When an energetic Erin Mathias enrolled her child at Mohawk Primary Center three years ago, she noticed the school’s Parent-Teacher Organization was, as she recalls, almost non-existent.
She, her husband, Kevin, and their blended family of five children spanning 11 years had just moved from Merrillville, Indiana to Park Forest, and although she wanted to have an active hand in her children’s educational opportunities, the door to such an opportunity seemed to be shut.
That’s why she quickly became active in what then was a group of two people.
“At first it was only us, Angela Watts and me,” Mathias said.
Suddenly Mathias became the vice president of the two-person PTO, and along with President Watts they began the difficult task of creating a fully functioning group dedicated to improving the quality of school life for children.
It took time and hard work, but she says the now energetic Mohawk PTO numbers 20 people
It was done, she said, through flyers informing parents of school events and urging them to attend. No school event was overlooked. Holidays, Mathias noted, were observed in part through “goody bags,” created by Mathias and the growing ranks of PTO members.
Late last year, Mathias enrolled in a seminar on the duties of a school board member.
With the departure late last year of Elementary District 163 Board member Christina Depee for Phoenix, Mathias, was drawn to the idea of working for the entire district, which comprises seven schools in a district encompassing portions of Park Forest and Chicago Heights.
She was also taking “tons of workshops” on topics including what a board position involved, the threat of misleading Artificial Intelligence information that could infest a classroom and how to counter that danger.
All this, she says, “ignited a fire within me.”
As a parent living in the district, she sent a notarized letter to the School Board as her application.
Eight candidates were interviewed. Mathias was not told she was selected until the night before last week’s board meeting, when she was sworn into the office.
In recent years, the District 163 School Board was often a chaotic mixture of angry board members publicly engaging in raucous debates with each other, along with allegations of nepotism, controversy over the high salaries of superintendents and complaints that some board members and parents do not live in the district.
On the surface, the board, under the leadership of longtime member Margaret McDannel, appears to have quieted some of the passions, but this is an election year, and we all know how that works.

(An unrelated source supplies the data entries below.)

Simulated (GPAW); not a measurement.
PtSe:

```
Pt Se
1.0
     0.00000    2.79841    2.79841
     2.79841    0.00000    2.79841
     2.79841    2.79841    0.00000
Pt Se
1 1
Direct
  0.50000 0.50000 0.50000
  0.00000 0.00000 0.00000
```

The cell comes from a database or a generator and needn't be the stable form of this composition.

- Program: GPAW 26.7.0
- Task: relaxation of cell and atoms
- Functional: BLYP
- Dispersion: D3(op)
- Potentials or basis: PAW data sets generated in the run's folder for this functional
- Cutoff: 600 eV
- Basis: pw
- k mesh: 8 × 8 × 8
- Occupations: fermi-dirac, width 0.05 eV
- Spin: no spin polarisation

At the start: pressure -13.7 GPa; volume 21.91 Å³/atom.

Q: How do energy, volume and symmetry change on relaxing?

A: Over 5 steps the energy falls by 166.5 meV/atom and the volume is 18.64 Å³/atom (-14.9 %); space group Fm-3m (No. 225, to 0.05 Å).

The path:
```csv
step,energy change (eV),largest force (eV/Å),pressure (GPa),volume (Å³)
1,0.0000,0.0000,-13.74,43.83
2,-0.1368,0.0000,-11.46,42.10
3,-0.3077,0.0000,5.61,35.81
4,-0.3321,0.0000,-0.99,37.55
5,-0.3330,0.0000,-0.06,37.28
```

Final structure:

For the record, seven candidates, including sitting board members Walter L. Mosby III, Jacqueline Jordan and Allison McCray, are running for reelection. Others on the ballot are Karen Kendrick, Ciji Collins, and Tegan Usher.
E$$ay conte$t
Dating back to its inception in 1949, Park Forest and military service veterans have held a hand-in-glove relationship. That is the reason the village’s Veterans Commission is again holding an essay contest publicizing that relationship.
There is a $100 prize waiting for a fifth through eighth grader living in Park Forest who submits the winning entry in the annual essay contest .
One can choose any one of three topics for entry: (1) explain the difference between Memorial Day and Veterans Day; (2) the reason Park Forest was planned for veterans returning from World War II; or (3) discuss what the village is doing for veterans in today’s world.
You can get more information on the rules and an entry blank at Village Hall, the Park Forest Library or, according to Mike Gans of the Veterans Commission, they should be available at your school by the end of the week.
This is the third year the Veteran’s Commission has sponsored the contest in an effort to make students aware of the history of the village, which celebrated its 75th birthday last year.
History is lost if our children cannot understand how we got where we are.